Language as a medium - An international hotel in Paris

Language is much more than a tool for obtaining information; it is also a way of organizing our perception of the world. It plays a very important role as a medium for social interaction.

When a Japanese hear's the word sushi he thinks of much more than a small piece of raw fish atop a firmly molded block of warm rice. Rather he imagines small dishes of soy sauce, boxes of sliced ginger (shôga), mugs of tea without handles, possibly a rotating conveyor belt filled with plates of a large assortment of fish, a special language that he can barely understand, a master chef with at least one assistant, a special smell associated only with sushi bars, and perhaps even a good friend with whom he often goes.

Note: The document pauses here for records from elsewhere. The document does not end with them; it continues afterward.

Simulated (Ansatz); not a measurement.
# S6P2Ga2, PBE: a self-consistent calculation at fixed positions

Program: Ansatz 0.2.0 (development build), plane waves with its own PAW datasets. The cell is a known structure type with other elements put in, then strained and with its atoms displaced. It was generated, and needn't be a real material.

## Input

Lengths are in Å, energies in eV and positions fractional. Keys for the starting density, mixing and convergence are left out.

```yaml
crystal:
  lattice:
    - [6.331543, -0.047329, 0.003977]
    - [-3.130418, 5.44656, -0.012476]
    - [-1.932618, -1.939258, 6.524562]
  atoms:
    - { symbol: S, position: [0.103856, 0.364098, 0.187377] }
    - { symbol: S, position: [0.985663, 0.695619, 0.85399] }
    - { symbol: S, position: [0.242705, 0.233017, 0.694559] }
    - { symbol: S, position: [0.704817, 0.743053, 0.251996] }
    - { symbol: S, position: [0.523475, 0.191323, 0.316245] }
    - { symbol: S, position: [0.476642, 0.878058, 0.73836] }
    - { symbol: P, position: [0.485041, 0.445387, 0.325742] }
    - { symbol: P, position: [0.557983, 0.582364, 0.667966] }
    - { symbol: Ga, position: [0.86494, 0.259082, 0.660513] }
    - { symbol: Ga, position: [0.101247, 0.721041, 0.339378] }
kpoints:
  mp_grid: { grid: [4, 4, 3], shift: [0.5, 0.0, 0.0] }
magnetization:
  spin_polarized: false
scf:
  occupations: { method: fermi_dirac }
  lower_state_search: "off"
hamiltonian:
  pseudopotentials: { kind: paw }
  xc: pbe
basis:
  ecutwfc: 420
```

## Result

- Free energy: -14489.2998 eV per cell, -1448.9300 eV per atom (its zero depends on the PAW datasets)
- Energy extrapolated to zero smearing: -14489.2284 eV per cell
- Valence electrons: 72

When a Japanese hears the word nihon (one of two comtemporary Japanese words for Japan) he might have mixed feeling of pride, happiness, and anger depending on whether: he once ran in the world olympics for the Japanese team; just gave birth to a baby boy, who looks very much like his handsome Japanese grandfather; or fought during the war in the service of his emperor, only to discover that in the end that Japan was just like any other country of the world and not a master race. No matter the Japanese, who hears the word,  he knows the difference between the words nihon and Japan, and probably feels much better when he hears the former.

When a Japanese enters the lobby of an international hotel in Paris, after having just spent the past hour explaining to a French speaking police officer in English, that Japanese drive on the opposite side of the street, and it was for this reason that he turned into the wrong lane in the middle of rush hour traffic, he is elated to hear what appear to be voices speaking in Japanese. He cares little, if they are carrying Japanese passports, or are second generation Americans whose parents were born in Japan. Simply he is drawn to the familiar sound that he has heard spoken around him ever since he was a child. This is the "magic" of language, something that we can only truly appreciate as native speakers, or as foreigners with long residence in the country of our second acquired language.

Japanese can enjoy the "magic" of language, when seated in a taxi listening to a radio talk show on their way home after the trains have stopped. The same can be felt while watching a play in an underground theâtre in Shibuya or visiting a Shinjuku nightclub in which spoken Japanese is the primary source of entertainment. In these places linguistic puns or other plays on words form an important part of the entertainment. The mention of an important historical figure or the name of a famous politicians, the reference to a well-known place or popular movie star, or the use of a trendy word or pop phrase all blend together to make one feel at home among a group of complete strangers -- people intimately involved in the same society in which you were born, raised, and work, but whom you do not know. In short, it feels good to be a part of one's own society and virtually no information has been communicated that you do not already know -- simply it has been rearranged in a way that you have never thought possible, thus making everything fit together much better than it did before. Alternatively, you are shown in an amusing way how you have put ideas together in the past that really should be placed apart.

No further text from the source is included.